In the Selous Game Reserve in Southern Tanzania, construction work has begun in earnest on a controversial hydropower plant. Earlier this month, Energy Minister Mesard Kaleman announced that preparations had been completed and the two Egyptian companies awarded the contract could now go ahead with building the dam on the Rufiji River.
The project has been widely criticized as it involves large-scale destruction of the game reserve which is listed as a UNESCO World Heritage Site.
In an interview with DW, he said this had not been part of the original energy program. On the contrary, there had been talk of the need to diversify in order to guarantee the supply of energy. Kirchgatter says this is vital “as Tanzania is already dependent to a large degree on the water of the Rufiji River.” Power plants already exist upstream. As a result of climate change, droughts now occur more frequently in this region, Kirchgatter said, and it would not be wise to rely on the water of a single river.
Someone else who thinks that a mega project of this kind will not be able to solve Tanzania’s electricity supply problems is German politician Christoph Hoffmann, development spokesman of the FDP parliamentary group in the lower house of parliament, the Bundestag.
Hoffmann says Tanzania does not have enough water pipes or grid connections, which means that if more electricity were to be produced, it could not be transported to the regions where it is needed. One can only speculate about the dam’s economic success, Hoffman told DW, but it is a fact that vast areas of forest have been destroyed ahead of construction. Against the background of the global climate crisis, there can be no justification for allowing so many trees to be felled ” which could have stored carbon dioxide,” he said.

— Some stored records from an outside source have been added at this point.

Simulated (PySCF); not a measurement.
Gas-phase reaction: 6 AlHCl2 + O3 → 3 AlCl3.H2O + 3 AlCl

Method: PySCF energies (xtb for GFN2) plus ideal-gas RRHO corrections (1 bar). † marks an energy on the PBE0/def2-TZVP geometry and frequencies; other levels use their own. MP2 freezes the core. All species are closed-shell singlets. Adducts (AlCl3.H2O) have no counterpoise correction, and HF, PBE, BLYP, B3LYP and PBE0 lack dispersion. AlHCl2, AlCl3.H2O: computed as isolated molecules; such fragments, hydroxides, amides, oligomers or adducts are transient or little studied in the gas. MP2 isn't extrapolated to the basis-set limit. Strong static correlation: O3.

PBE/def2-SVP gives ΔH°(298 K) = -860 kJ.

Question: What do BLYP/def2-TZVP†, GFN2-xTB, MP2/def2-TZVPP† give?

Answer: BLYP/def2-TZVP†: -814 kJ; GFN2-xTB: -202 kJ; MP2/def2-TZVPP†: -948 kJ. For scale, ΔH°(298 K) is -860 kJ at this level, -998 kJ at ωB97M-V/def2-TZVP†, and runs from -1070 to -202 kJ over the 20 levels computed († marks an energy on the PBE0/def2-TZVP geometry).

During a Bundestag debate in January this year, Hoffmann’s Liberal Free Democrats argued for development aid for Tanzania to be linked to the country abandoning construction of the dam. This was widely criticized by other parties.
The FDP proposal was rejected by the Greens who said it amounted to dictating to the Tanzanian government what it should do. A separate proposal, to use gas turbines as an interim solution, was also turned down, with several parliamentarians saying that would open the door for another 50 years of fossile fuel burning.
Project Financing Unclear
Hoffmann regrets the outcome. He says his party’s suggestion would have allowed Tanzania’s president John Magafuli to save face while securing the country’s power supply. Time would also have been won to build a decentralized, sustainable source of power. Hoffmann points out that the Bundestag had agreed to provide financial support for the Selous Game Reserve. Therefore, he says, if Tanzania were to destroy the reserve, the consequence should be that the financial aid would be stopped. “Otherwise the government would not be credible in the eyes of its own taxpayers. You can’t support something that is then destroyed.”
Hoffmann is not optimistic that the project can still be stopped. The financing is far from secure — so far some $500 million (€446 million) has been made available. Estimates of the total costs range from $3.9 billion to $10 billion. According to Hoffmann, it has not been possible so far to establish where the money is to come from. Neither the World Bank nor the International Monetary Fund (IMF) have approved loans. Hoffmann suspects China could get involved.
Africa’s Largest Game Reserve
“The Tanzanian government thinks it can generate a certain pressure to act by creating a fait accompli,” the WWF’s Kirchgatter told DW. If the region is removed from the UNESCO list, it may be possible to attract additional investors since the argument that a world heritage site was being destroyed would no longer be relevant.
The Selous Game Reserve is considered to be Africa’a largest. It covers more than 50,000 square kilometres (19,305 square miles). Its rich flora and fauna secured it a place on the UNESCO World Heritage list in 1982.
To build the dam, the future flooding area must be freed of all vegetation. That’s an area that far exceeds 1,000 square kilometres. The consequences would be devastating, Kirchgatter says. Along with the dam, roads and settlements would also be created in the reserve area and the whole region would become industrialized. Outside the reserve, downstream, the consequences would also be dramatic. There would be no more floodings as in the past to supply the mangrove swamps in the river delta with sweet water and protect the coast. Fishermen in the delta could suffer if it dried out.